Plant seeks perfect balance of man and machine.
The 1991–96 NSX is catching up to its more powerful siblings
It’s been more than 30 years since Acura first unveiled the NSX, and after a long hiatus, a new model is back on sale. But it’s the first generation that still captivates enthusiasts with its lightweight, communicative chassis, and clean styling. Pop-up headlights don’t hurt, either.
In the latest Hagerty Vehicle Rating, the early NSX continues to be a strong performer, as potential buyers research the car and new buyers add them to their insurance policies quite frequently. Add to that their increased values and the 1991-1996 Acura NSX has earned an HVR score of 85, up from its previous 79.
[Editor’s Note: The Hagerty Vehicle Rating takes auction and private sales results, insurance quoting activity, and the number of new policies purchased into consideration, to sort hundreds of car models and compare them to the collector car market as a whole. Our valuation team then assigns a score from 1-to-100, with a 50 denoting a car that’s aligned with the overall market trend. Popular cars that are gaining interest and value will score higher, those with flagging interest or sale prices score lower. A vehicle’s position on the list isn’t always a sign of future collectibility—it’s more of a pulse of the current market and an indicator of what’s hot and not.]
Hagerty valuation specialist James Hewitt weighed in on the classic NSX market, which has given the new NSX market a run for its money. “The most recent HVR was the highest for the NSX since March 2017,” Hewitt explained. That’s up from a dip in interest noted in early 2019.
Ever since that early 2019 slump, things have been headed up for the NSX. “So far early 2020 was very strong for quoting of the first-gen NSX, the strongest since double-digit growth of 2016/2017. Five of the last 12 months had double-digit growth.”
While the 1997 model brought powertrain upgrades—a 290-horsepower 3.2-liter V-6 replaced the 270-horsepower 3.0-liter—and are still more expensive, the later cars have been losing value while the early cars are catching up. The median #3 (Good) value of the updated first-gen NSX is down 8 percent to $59,200 while the 1991-1996 models have increased 15 percent to an average #3 value of $52,400.
Hewitt sums it up, “The NSX appeals more to the European sports car crowd, such as Porsche owners, than enthusiasts of cars that are much easier to tune such as the Supra and RX-7. As late-model Porsches are rising and Japanese cars are becoming accepted as collector cars, an NSX for the price of a 996 Turbo is looking ever more enticing.”
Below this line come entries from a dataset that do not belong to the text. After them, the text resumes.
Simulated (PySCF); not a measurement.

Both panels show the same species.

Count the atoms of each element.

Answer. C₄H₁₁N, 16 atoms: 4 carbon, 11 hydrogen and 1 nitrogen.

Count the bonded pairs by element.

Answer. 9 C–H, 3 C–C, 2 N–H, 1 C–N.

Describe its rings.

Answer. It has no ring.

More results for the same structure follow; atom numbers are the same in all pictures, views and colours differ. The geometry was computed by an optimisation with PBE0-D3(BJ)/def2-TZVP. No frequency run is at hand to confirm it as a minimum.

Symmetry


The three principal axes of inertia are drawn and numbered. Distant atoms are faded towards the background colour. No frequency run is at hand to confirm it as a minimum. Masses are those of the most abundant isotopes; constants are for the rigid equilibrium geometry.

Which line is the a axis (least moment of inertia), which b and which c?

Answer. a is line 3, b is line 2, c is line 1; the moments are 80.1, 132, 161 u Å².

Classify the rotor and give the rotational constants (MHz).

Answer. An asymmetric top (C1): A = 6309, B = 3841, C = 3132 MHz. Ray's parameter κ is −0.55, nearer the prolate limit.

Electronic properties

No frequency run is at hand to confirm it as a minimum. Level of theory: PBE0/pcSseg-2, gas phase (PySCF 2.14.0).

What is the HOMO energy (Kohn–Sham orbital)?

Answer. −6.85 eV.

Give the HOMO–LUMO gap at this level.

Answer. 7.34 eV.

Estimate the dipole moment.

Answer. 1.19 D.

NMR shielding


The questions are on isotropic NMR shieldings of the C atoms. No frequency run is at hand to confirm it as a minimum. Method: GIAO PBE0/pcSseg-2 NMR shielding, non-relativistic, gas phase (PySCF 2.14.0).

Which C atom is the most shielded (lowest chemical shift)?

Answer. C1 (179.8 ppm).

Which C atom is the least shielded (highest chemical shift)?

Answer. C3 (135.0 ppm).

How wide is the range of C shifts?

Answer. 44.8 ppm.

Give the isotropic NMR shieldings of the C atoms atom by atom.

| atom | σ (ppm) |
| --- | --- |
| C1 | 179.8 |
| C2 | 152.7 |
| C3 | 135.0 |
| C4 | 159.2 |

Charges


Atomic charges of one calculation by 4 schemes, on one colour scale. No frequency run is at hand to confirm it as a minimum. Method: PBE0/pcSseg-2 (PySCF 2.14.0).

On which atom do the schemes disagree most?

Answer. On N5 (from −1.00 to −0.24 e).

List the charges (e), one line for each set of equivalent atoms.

Indeed, an NSX is a rare sight compared to its six-cylinder competition from Stuttgart. It’s not crystal clear where where the market is headed, but for now, the early NSX and its 8300-rpm V-6 are proving that outright power isn’t always necessary in a well-rounded driver’s car.
To be clear, though, I personally wouldn’t begrudge horsepower-hungry fans—provided the move is reversible—for swapping in a trusty LS motor. There, I said it!